Our review of a ruling on summary judgment is de novo,

applying the same legal standard as the trial court. Townsend v.

Pierre, 221 N.J. 36, 59 (2015) (citing Davis v. Brickman

Landscaping, Ltd., 219 N.J. 395, 405 (2014)). "Summary judgment

must be granted 'if the pleadings, depositions, answers to

interrogatories[,] and admissions on file, together with the

affidavits, if any, show that there is no genuine issue as to any

material fact challenged and that the moving party is entitled to

a judgment or order as a matter of law.'" Town of Kearny v.

Brandt, 214 N.J. 76, 91 (2013) (quoting R. 4:46-2(c)).

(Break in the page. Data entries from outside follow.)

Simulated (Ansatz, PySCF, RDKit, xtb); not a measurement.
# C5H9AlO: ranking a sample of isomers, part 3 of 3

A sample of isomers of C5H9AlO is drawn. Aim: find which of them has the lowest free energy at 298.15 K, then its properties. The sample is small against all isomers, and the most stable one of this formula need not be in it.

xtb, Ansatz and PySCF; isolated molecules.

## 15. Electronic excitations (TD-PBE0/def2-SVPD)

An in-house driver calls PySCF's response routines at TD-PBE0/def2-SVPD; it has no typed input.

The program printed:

Thus, we consider, as the trial judge did, whether "the

competent evidential materials presented, when viewed in the light

most favorable to the non-moving party, are sufficient to permit

a rational factfinder to resolve the alleged disputed issue in

favor of the non-moving party." Ibid. (quoting Brill, supra, 142

N.J. at 540). If there is no genuine issue of material fact, we

must then "decide whether the trial court correctly interpreted

the law." Massachi v. AHL Servs., Inc., 396 N.J. Super. 486, 494

(App. Div. 2007), certif. denied, 195 N.J. 419 (2008) (citing

4 A-0763-16T3 Prudential Prop. & Cas. Co. v. Boylan, 307 N.J. Super. 162, 167

(App. Div.), certif. denied, 154 N.J. 608 (1998)). We accord no

deference to the trial judge's conclusions on issues of law and

review issues of law de novo. Nicholas v. Mynster, 213 N.J. 463,

478 (2013).

We first address Frison's claim of error in granting summary

judgment on behalf of the Mercer County defendants. Having

considered the discovery record, we conclude that Frison's claim

that the Mercer County defendants allowed a dangerous condition

to exist on its premises, i.e., a poorly illuminated gravel parking

lot, is without basis in fact and fails as a matter of law.

The claim by Frison is governed by the Tort Claims Act (TCA).

N.J.S.A. 59:1-1 to 12-3. N.J.S.A. 59:4-2 provides that a public

entity is liable if a plaintiff establishes: (1) the public

property was in a dangerous condition at the time of the injury;

(2) the injury was proximately caused by the dangerous condition;

(3) the dangerous condition created a reasonably foreseeable risk

of the kind of injury which was incurred; and (4) a negligent or

wrongful act or omission of a public employee created the dangerous

condition, or a public entity had actual or constructive notice

of the condition. Additionally, a public entity is not liable for

a dangerous condition of its property if "the action the entity

5 A-0763-16T3 took to protect against the condition or the failure to take such

action was not palpably unreasonable." N.J.S.A. 59:4-2.

The heightened "palpably unreasonable" standard applies to

dangerous conditions of public property, and is intended to comport

with the principles of liability used by the courts for local

public entities in their capacity as landowners. Margolis &

Novack, Claims Against Public Entities, 1972 Task Force Comment

on N.J.S.A. 59:4-2 (2016). Although the statute has been broadly

applied, it is nevertheless limited to instances where a dangerous

condition of public property itself is at issue. Ibid.; Ogborne

v.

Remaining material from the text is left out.